A quick question: what operations do pg_encrypted_* support? Are (in)equality checks sufficient to fulfill real-world queries?
> https://www.postgresql.org/message-id/flat/89157929-c2b6-817b-6025-8e4b2d89d88f@enterprisedb.com
Thanks for referring me to your TCE project, nice work! It takes time to go through the long thread of discussion and the patch.
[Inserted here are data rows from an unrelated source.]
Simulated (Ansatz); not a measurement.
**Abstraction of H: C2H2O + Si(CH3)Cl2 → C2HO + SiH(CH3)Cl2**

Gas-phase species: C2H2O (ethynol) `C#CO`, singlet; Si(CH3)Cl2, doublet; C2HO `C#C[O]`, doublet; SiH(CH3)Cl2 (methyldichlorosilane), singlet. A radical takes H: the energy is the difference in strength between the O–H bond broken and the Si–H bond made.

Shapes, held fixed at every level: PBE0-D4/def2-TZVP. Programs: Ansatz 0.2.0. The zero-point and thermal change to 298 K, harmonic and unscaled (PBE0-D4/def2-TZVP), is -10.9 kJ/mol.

A quick question: what operations do pg_encrypted_* support? Are (in)equality checks sufficient to fulfill real-world queries?
--
Best,
Mingyu
Peter Eisentraut <peter@eisentraut.org> 于2023年10月11日周三 14:43写道:
On 10.10.23 08:42, Mingyu Li wrote:
> We have developed an extension, allowing PostgreSQL to run queries over
> encrypted data. This functionality is achieved via user-defined
> functions that extend encrypted data types and support commonly used
> expression operations. Our tests validated its effectiveness with TPC-C
> and TPC-H benchmarks. You may find the code here:
> https://github.com/SJTU-IPADS/HEDB <https://github.com/SJTU-IPADS/HEDB>.
>
> This PoC is a reimplementation fork while collaborating with a cloud
> database company; the aim is to enable their DBAs to manage databases
> without the risk of data leaks, /meeting the requirements of laws such
> as GDPR./
>
> I am wondering if anyone thinks this is a nice feature. If so, I am
> curious about the steps to further it mature and potentially have it
> incorporated as a part of PostgreSQL contrib.
FYI, see also
<https://www.postgresql.org/message-id/flat/89157929-c2b6-817b-6025-8e4b2d89d88f@enterprisedb.com>
for a similar project.